The excerpt comes from a book published in 1875: A Gentleman’s Guide to Etiquette by Cecil B. Hartley. Hartley’s rules may be over 100 years old, but they’re just as true today as they ever were.
1. Even if convinced that your opponent is utterly wrong, yield gracefully, decline further discussion, or dexterously turn the conversation, but do not obstinately defend your own opinion until you become angry.
2. Retain, if you will, a fixed political opinion, yet do not parade it upon all occasions.
3. Never interrupt anyone who is speaking.
4. It is ill-bred to put on an air of weariness during a long speech from another person.
5. In a general conversation, never speak when another person is speaking, and never try by raising your own voice to drown that of another.
6. Never, unless you are requested to do so, speak of your own business or profession in society.
7. In a dispute, if you cannot reconcile the parties, withdraw from them.
8. Never, during a general conversation, endeavor to concentrate the attention wholly upon yourself.
9. A man of real intelligence and cultivated mind is generally modest.
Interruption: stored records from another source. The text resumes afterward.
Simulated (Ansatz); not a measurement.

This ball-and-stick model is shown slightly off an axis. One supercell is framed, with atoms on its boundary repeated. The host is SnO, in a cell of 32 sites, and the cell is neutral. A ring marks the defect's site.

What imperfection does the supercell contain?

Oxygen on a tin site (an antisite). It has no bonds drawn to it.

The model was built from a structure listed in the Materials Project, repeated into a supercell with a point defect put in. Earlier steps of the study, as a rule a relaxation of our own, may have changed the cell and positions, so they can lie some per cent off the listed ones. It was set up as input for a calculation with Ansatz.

10. It is as great an accomplishment to listen with an air of interest and attention, as it is to speak well.
11. Never listen to the conversation of two persons who have thus withdrawn from a group.
12. Make your own share in conversation as modest and brief as is consistent with the subject under consideration, and avoid long speeches and tedious stories.
13. Speak of yourself but little.
14. If you submit to flattery, you must also submit to the imputation of folly and self-conceit.
15. In speaking of your friends, do not compare them, one with another.
16. Avoid, in conversation all subjects which can injure the absent.
17. The wittiest man becomes tedious and ill-bred when he endeavors to engross entirely the attention of the company in which he should take a more modest part.
18. Avoid set phrases, and use quotations but rarely.
19. Avoid pedantry; it is a mark, not of intelligence, but stupidity.
20. Speak your own language correctly; at the same time do not be too great a stickler for formal correctness of phrases.
21. Never notice it if others make mistakes in language. To notice by word or look such errors in those around you is excessively ill-bred.
22. If you are a professional or scientific man, avoid the use of technical terms.
23. In conversing with a foreigner who speaks imperfect English, listen with strict attention, yet do not supply a word, or phrase, if he hesitates.
24. Be careful in society never to play the part of buffoon, for you will soon become known as the “funny” man of the party, and no character is so perilous to your dignity as a gentleman.
25. Avoid boasting. To speak of your money, connections, or the luxuries at your command is in very bad taste.
26. While refusing the part of jester yourself, do not, by stiff manners, or cold, contemptuous looks, endeavor to check the innocent mirth of others.
27. When thrown into the society of literary people, do not question them about their works.
28. It is extremely rude and pedantic, when engaged in general conversation, to make quotations in a foreign language.
29. To use phrases which admit of a double meaning, is ungentlemanly.
30. If you find you are becoming angry in a conversation, either turn to another subject or keep silence.
31. “Never talk of ropes to a man whose father was hanged” is a vulgar but popular proverb. Avoid carefully subjects which may be construed into personalities, and keep a strict reserve upon family matters.
32. If you have traveled, although you will endeavor to improve your mind in such travel, do not be constantly speaking of your journeyings.
33. When asking questions about persons who are not known to you, in a drawing-room, avoid using adjectives.
34. Avoid gossip; in a woman it is detestable, but in a man it is utterly despicable.
35. Do not officiously offer assistance or advice in general society. Nobody will thank you for it.
36. Avoid flattery. A delicate compliment is permissible in conversation, but flattery is broad, coarse, and to sensible people, disgusting.
37. A lady of sense will feel more complimented if you converse with her upon instructive, high subjects, than if you address to her only the language of compliment. In the latter case she will conclude that you consider her incapable of discussing higher subjects, and you cannot expect her to be pleased at being considered merely a silly, vain person, who must be flattered into good humor.